Four months after raising questions about Apple's foreign earnings and taxes, the U.S. Securities and Exchange Commission has ended its investigation without plans to take any further action.
In June, the SEC initiated its examination of Apple's Form 10-K filing from September 2012 just shortly after the U.S. Senate's Permanent Subcommittee on Investigations had called the company's chief executive Tim Cook to testify about Apple's payment of taxes.
America's intense government scrutiny of one of its most successful companies relates to the fact that Apple maintains vast overseas holdings that it will not repatriate into the U.S. because American tax laws would claim over a third of it.
According to the LA Times, Congress drafted a report claiming that Apple was believed to have set up "a sophisticated series of international subsidiaries and tax strategies to cut its U.S. federal tax bill by $74 billion between 2009 and 2012."
However, Apple's earnings have increasingly shifted from the U.S. to international markets, where its business is conducted from countries that have lower tax rates. The company's international operations accounted for 61 percent of its revenue last year, and increased to two-thirds of its revenue in the first calendar quarter of 2013.
Apple's cash is in Ireland, not the Cayman Islands
The SEC initially asked for more information about Apple's holdings on June 13. Apple responded, stating that "substantially all of the Companyâs $40.4 billion in undistributed international earnings intended to be indefinitely reinvested in operations outside the U.S. (as of September 29, 2012) was generated by subsidiaries organized in Ireland, which has a statutory tax rate of 12.5%."
In other words, Apple's international earnings are held and taxed in Ireland, and the company plans to sit on them until they can be reinvested into its international operations.

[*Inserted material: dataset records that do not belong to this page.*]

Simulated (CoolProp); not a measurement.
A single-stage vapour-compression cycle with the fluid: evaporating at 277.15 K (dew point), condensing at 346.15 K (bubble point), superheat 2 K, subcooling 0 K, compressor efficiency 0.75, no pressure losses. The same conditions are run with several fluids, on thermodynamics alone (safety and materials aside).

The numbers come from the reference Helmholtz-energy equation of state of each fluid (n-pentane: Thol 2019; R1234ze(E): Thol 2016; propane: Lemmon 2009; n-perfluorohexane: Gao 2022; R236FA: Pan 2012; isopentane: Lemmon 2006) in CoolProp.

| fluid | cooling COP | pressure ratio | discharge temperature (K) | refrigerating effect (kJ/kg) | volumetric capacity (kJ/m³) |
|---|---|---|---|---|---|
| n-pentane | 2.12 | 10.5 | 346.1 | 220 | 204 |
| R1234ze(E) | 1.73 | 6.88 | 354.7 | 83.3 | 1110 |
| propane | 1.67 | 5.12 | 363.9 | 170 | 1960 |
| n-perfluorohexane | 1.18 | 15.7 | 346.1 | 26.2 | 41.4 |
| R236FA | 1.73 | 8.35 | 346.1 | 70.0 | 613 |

Cook had earlier told the U.S. Congress, "We pay all the taxes we owe." The company estimates that it will pay $7 billion in federal U.S. taxes this year.
Cook's testimony also outlined that Apple does not use "tax gimmicks," specifically noting that it does not:
- Move its intellectual property into offshore tax havens and use it to sell products back into the U.S. in order to avoid U.S. tax.
- Use revolving loans from foreign subsidiaries to fund its domestic operations.
- Hold money on a Caribbean island
- Have a bank account in the Cayman Islands.
Investors blindly jonesing for a hit
A variety of shareholders have been intently interested in collecting a cut of Apple's cash earnings, with many complaining that the company's cash is currently earning only very conservative returns. However, were Apple to simply distribute its cash holdings to shareholders, over a third would vanish during repatriation from U.S. taxation.
Recipients would also be taxed on those dividends as investment income, resulting in an even greater net loss of value in the form of taxation. There would also be nothing left to hold up Apple's stock price, which the market has valued at very close to nothing above its actual cash pile.
Wall Street remains baffled by Apple's business model of making products people want, rather than following Samsung or Amazon in selling large volumes at much lower (or zero) profits, a game plan many investors seem to consider more sustainable over the long term.
SEC: tell investors of Irish tax risks
In July, the SEC's primary response to Apple was that it should clarify that its "foreign" holdings were specifically Irish holdings.
"Your responses state that your Irish subsidiaries generated substantially all of your $40.4 billion in undistributed international earnings, creating a tax benefit of approximately $5.9 billion in 2012," the SEC wrote. "Thus, it appears that you should specifically reference the potential risks associated with any changes in Irish tax laws."
Apple responded, saying it would add references to Ireland and the potential for tax law changes in that country to have an impact on its operations. The company also clarified that its U.S. earnings were enough to fund its planned expenses, which would include capital investments in its Apple Campus 2 project, various U.S. Data Centers now under construction and retail expansions.
The company is also funding massive stock buybacks and large dividend payments to shareholders using debt, essentially borrowing against the value of its cash to benefit shareholders without squandering its resources on voluntary tax payments it does not have a legal obligation to pay.
The majority of Apple's domestic sales generate state sales taxes, are handled by retail employees who generate income and other payroll taxes, and have created one of America's healthiest and most prosperous new industries: mobile app development. App Store revenue is taxed domestically, both in end user sales and in the billions in income Apple pays out to its Mac and iOS developers.
At the beginning of September, the SEC noted that it had completed its review and had no plans to take further action related to Apple's income and tax matters.